Even when the recursive form is a more natural representation, like arithmetic sequences: start at s, increase by d with each step:

  a(0) = s, a(n) = a(n-1)+d

  a(n) = s + n*d
The analytical form seems simpler, neater, more "right" and more efficient to me - even though, if you want the whole sequence, the recursive form is more efficient (given tail-call optimisation).

I suspect I'm just not smart enough.

fp can be much shorter, and the execution model isn't actually hidden, just unfamiliar (and unintuitive and unnatural - for me). Consider: all suffixes of a list. In jq:

  while( length>0; .[1:] )



>I suspect I'm just not smart enough

Nah, I have a PhD in math and I agree with you completely. Imperative is way better. And most mathematicians agree with me. You can see this by cracking open any actual math or logic journal and looking how they write pseudocode (yes, pseudocode: where things like performance don't matter one tiny little bit). You'll see they're almost entirely imperative. Sometimes they even use GOTO!


Agreed. I arrived at programming through math (B.S. in Mathematics) and have no love for FP. At the end of the day all software (except hobby projects) is mostly about maintaining it. FP adds unnecessary complexity, abstraction and obfuscations. None of those qualities help code maintenance.


Is this view of FP based on actual experience maintaining a non-trivial program written in an FP language? In my experience, FP doesn’t necessarily add a lot of unnecessary complexity. Sure, languages like Haskell are perhaps initially a bit more abstract when learning them, but once you know the basics, you can write pretty straightforward code in it. You can also do crazier things, but there is no need for that in most software.

Keeping a functional style, regardless of the language (although FP languages lend themselves better to this) can help in keeping code more decoupled, since you have to be explicit about side effects.

I think that both FP and imperative languages have places where they shine, and I freely switch between them depending on the project. Given how much some imperative languages have recently borrowed from FP languages, I think that this shows that functional programming has some significant merits.


>You can also do crazier things, but there is no need for that in most software.

For dev teams of sufficiently large size, a general principle is: whatever crazy things the language allows, someone is going to do and commit into the codebase.

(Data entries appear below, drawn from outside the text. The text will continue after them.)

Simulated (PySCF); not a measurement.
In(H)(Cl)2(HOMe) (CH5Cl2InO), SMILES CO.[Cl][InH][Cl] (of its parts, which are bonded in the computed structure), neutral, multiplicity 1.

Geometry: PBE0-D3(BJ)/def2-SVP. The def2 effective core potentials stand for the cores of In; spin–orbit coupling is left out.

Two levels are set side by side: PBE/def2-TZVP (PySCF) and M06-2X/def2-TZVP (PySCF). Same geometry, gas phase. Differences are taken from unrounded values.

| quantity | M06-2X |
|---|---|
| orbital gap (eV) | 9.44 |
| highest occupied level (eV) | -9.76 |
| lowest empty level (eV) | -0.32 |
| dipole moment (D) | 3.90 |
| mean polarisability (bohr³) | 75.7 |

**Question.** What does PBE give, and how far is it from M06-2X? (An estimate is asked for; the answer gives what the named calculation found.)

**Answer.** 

Lately I’ve been thinking that a lot of code style debates center around an explicit versus implicit axis. Imperative is more explicit, and, in one sense, easier to see what’s going on since it lays everything out step by step. On the other hand, those same steps are a mix of essential steps (that deal with the problem being solved) and accidental steps (that deal with computer and code in order to get the job done.)

It seems to me that OOP, Functional, and Relational programming models try to abstract away the accidental steps, but like all abstractions there are limitations.

I suspect that once familiar with one of these models, imperative seems awfully tedious, however now the code is more obscure to those not well versed in the paradigm, thus we have a trade off between ease of use for many and optimal for some.


Implicit also means a tradeoff in estimating performance, an instance of an abstraction leaking.

I've been trying to think of a totally clean functional abstraction, i.e. that's functional under the hood, but there's no way to tell. Perhaps in a compiler?


Absolutely, explicit vs implicit is part of imperative vs. functional. And doing more with less information is elegant - and has a deeper significance in terms of Occam's Razor, that simplicity tends to closer to the truth, and therefore generalizes better. And, like pg's take, shorter code means less code to write, to read, to modify.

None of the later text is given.